Quasi-Newton Transition State Optimization
In order to estimate the kinetics of thermally activated processes, one must determine the energy of the transition state. This transition state is a first-order saddle point on the potential energy surface, i.e., it is a maximum along the reaction coordinate, but a minimum with respect to all other directions in configurational space. We have developed an efficient Quasi-Newton algorithm to optimize the structure of the transition state.
In Quasi-Newton schemes, the atomic forces are minimized by ussing the Hesse matrix (Hessian) that describes how forces change upon small displacements of the atoms. Computing the Hesse matrix directly is very costly. Therefore, one replaces the exact Hessian by a guess that is then improved iteratively based on the force changes in the previous steps.
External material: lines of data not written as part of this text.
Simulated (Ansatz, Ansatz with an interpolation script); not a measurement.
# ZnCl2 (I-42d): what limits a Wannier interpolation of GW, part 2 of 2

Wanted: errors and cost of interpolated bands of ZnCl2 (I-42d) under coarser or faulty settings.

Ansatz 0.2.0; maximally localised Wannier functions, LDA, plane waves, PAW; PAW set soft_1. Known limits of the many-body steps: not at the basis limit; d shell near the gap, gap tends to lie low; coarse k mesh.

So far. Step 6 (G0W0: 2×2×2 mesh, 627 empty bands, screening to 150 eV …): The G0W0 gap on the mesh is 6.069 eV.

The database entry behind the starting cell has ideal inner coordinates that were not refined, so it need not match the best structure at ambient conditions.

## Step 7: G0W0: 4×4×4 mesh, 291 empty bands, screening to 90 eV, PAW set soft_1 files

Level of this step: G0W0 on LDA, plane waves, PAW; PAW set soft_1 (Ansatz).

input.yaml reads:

Our approach builds upon our on-the-fly fitting of a simplified model for the initial Hessian developed for energy minimization [1], namely a bond-stretching model (and optional angular terms) that is automatically generated from the atomic positions. This approach is also known as redundant internal coordinates, and in its naive implementation has a huge number of unknown force constants. To minimize the number of free parameters, all bonds are therefore typified according to bond length and chemical species, and all bonds of the same type are then treated as equal. This allows to determine all the parameters from a few displacements only, often only a single one. This initial model gives a qualitatively correct picture of the Hessian that is much better than the commonly applied diagonal in the optimization coordinates, and thus also needs fewer corrections by subsequent optimization steps.
In energy minimization, we enforce a positive definite Hessian by making all force constants positive and using Broyden-Fletcher-Goldfarb-Shanno (BFGS) updates. For transition state optimization, the challenge is to identify the reaction coordinate, and ensure it maintains a negative curvature only along this direction. While there is no general solution to this problem, we very often have a reasonable guess of the direction of the transition coordinate at the barrier. For instance, if we know the initial and final minimum structure, we could use the linear interpolation of atomic positions to estimate the direction of the transition coordinate in configurational space. Even if this is not perfect, it will be sufficient to make reasonable first steps. As the optimization proceeds, we monitor the eigenvalues and eigenvectors of the updated Hessian to identify and maintain the best guess for the negative-curvature direction.
Thus, the algorithm proceeds as follows. First, the bond-stretching (and possible angle-deformation) model is parametrized enforcing a Hessian with non-negative eigenvalues (positive semi-definite). This Hessian is then corrected along the current guess for the reaction coordinate direction in Cartesian coordinates using Murtagh-Sargent updates to enforce a negative curvature. Then, the Hessian updates are made in Cartesian coordinates using the force-displacement relationships from the previous steps. The resulting Hessian is then diagonalized (yielding the spectral representation of eigenvalues and eigenvectors) and analyzed. If the Hessian has exactly one negative eigenvalue, the corresponding eigenvector is used to update the transition coordinate direction for future steps. If there is no negative eigenvalue, the Murtagh-Sargent update for the transition direction is repeated to ensure a energy maximization along this direction. If there are two or more negative directions, the curvature in the negative subspace is corrected by inverting the components that are orthogonal to the current guess of the transition direction. The spectral representation is also used to limit step-sizes in a meaningful manner, namely by minimizing the predicted force while constraining the total step length.
The algorithm was implemented in the SPHInX code (available as ricTS structure optimizer). It was tested and used for determining field evaporation paths from Al surfaces in the vicinity of a grain boundary (see image). It takes a comparable number of steps as the energy minimization (usually 10-30 force evaluations, depending on the quality of the initial structure). This makes it significantly more efficient for transition barriers than nudged-elastic band (NEB) approaches for the same task. Of course, NEB yields additional points on the minimum energy path that may be useful for further investigations beyond the kinetic barriers. Yet, when the focus is on barrier computation for reasonably well-defined reaction paths, our direct optimization of the transition state is ideally suited.